Database Reference
In-Depth Information
6
Challenges Ahead
Above we showed that compression provides a powerful approach to both mining
and using patterns in a range of data mining tasks. Here we briefly identify and
discuss a number of open research problems.
6.1
Toward Mining Structured Data
When compared to other data types, compressing itemset data is relatively simple.
The most important reason is that the data is unordered over both rows and columns,
and hence tuples can be considered as sets of items, and the data as a bag of tuples.
For 'spatial' binary data, where the order of rows and columns does matter, many
tasks already become more difficult. A good example is the extension of tiling, called
geometric tiling [ 19 ], which aims at finding a hierarchy of (noisy) tiles that describe
the data well. Finding optimal sub-tiles is more difficult than mining itemsets, as we
now also have to consider every subset of rows. STIJL efficiently finds the MDL-
optimal sub-tile in order to greedily find good tilings [ 63 ].

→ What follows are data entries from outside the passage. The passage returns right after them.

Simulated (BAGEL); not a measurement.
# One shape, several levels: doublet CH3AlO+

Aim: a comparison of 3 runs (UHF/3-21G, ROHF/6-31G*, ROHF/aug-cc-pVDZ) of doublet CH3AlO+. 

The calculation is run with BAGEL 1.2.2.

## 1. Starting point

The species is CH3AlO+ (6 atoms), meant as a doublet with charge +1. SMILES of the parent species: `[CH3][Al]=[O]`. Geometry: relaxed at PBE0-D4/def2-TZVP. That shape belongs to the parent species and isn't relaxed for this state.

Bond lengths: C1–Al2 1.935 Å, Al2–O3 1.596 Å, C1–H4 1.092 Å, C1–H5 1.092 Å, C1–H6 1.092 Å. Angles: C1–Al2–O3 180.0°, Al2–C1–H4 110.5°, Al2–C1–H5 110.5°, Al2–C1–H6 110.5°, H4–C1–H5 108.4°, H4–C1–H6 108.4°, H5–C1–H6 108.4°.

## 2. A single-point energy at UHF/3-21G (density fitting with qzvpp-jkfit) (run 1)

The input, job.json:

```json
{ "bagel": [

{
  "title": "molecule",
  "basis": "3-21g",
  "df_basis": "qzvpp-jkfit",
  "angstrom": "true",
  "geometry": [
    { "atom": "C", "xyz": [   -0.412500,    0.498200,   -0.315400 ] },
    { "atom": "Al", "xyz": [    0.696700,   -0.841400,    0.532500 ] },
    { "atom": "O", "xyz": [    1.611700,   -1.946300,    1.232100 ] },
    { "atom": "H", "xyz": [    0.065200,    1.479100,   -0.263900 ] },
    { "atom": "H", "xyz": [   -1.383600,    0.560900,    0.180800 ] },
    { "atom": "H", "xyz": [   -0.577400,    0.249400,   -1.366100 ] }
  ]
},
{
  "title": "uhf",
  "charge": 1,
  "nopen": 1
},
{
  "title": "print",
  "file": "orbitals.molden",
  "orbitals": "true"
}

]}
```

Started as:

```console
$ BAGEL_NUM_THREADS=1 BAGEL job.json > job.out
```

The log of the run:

Another possible structural constraint is time: sequences and streams are both
series of data points, where sequences consist of events while data streams usually
consists of complete tuples, e.g., itemsets. Initial attempts to characterize sequence
data with patterns using compression include [ 64 ] and [ 34 ]. Lam et al. [ 35 ] mine
sequential patterns from streams, whereas the goal of Van Leeuwen and Siebes [ 36 ]
is to detect changes in data streams. All these are limited though. For example, none
are suited for the high velocity of big data streams, as well as suboptimal for data
consisting of shifting mixtures of distributions. Other open issues include allowing
overlap between patterns, as well as allowing multiple events per time-stamp.
Adding even more structure, we have trees, graphs, as well as multi-relational
data. In this area even fewer results have been published, though arguably these data
types are most abundant. For graphs, SLASHBURN [ 26 ] uses compression to separate
communities and hubs. For multi-relational data, two variants of KRIMP have been
proposed [ 32 , 33 ], yet their modeling power is limited by their restrictive pattern
languages—nor are direct candidate mining strategies available.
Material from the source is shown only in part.